ARLINGTON, VA. – Feb. 12, 2020 – The National Railway Labor Conference (NRLC) announced today that a federal court in Texas issued an order allowing freight railroads to immediately initiate negotiations over train crew staffing with the union that represents conductors. The court’s Feb. 11 order confirms that the union’s objections to collective bargaining must be arbitrated and, in the meantime, negotiations over the railroads’ proposal to redeploy conductors shall proceed.

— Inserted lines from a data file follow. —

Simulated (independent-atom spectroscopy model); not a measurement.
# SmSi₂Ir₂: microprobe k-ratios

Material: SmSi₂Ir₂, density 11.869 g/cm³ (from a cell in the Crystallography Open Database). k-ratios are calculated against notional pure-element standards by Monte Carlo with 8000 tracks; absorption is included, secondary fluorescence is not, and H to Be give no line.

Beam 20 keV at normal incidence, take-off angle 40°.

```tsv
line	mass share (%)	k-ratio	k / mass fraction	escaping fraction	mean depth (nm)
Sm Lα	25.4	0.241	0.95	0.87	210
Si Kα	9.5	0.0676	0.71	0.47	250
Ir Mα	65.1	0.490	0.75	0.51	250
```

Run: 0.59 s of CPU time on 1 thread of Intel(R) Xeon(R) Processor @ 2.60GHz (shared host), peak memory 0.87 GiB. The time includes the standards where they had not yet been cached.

The NRLC’s largest members, including the major U.S. freight railroads, filed a lawsuit last October in the U.S. District Court for the Northern District of Texas in Fort Worth against the International Association of Sheet Metal, Air, Rail and Transportation Workers, Transportation Division (SMART-TD). The union claimed that decades-old labor agreements bar any negotiations over crew staffing on freight trains. The freight railroads countered that collective bargaining is the proper forum to discuss the issue and that bargaining should proceed while the union’s objections could be resolved in arbitration.
The federal court’s 22-page decision carefully analyzes the parties’ arguments and upholds the railroads’ position in all respects. In particular, the court found that the union’s refusal to bargain is a violation of federal law. The court ordered SMART-TD to “bargain in good faith with each of the Railroads” over train crew redeployment and staffing issues.
In the new bargaining round, which began Nov. 1, 2019, the industry is seeking to leverage new safety and operational technologies to facilitate redeployment of train conductors. “The court ruling allows for serious discussions over all aspects of crew staffing,” said Brendan Branon, chairman of the NRLC and the National Carriers’ Conference Committee, the bargaining representative for the major U.S. freight railroads. “The industry wants to work collaboratively with SMART-TD to shape a future, ground-based role of the conductor and this ruling brings the parties to the bargaining table to begin those discussions now.”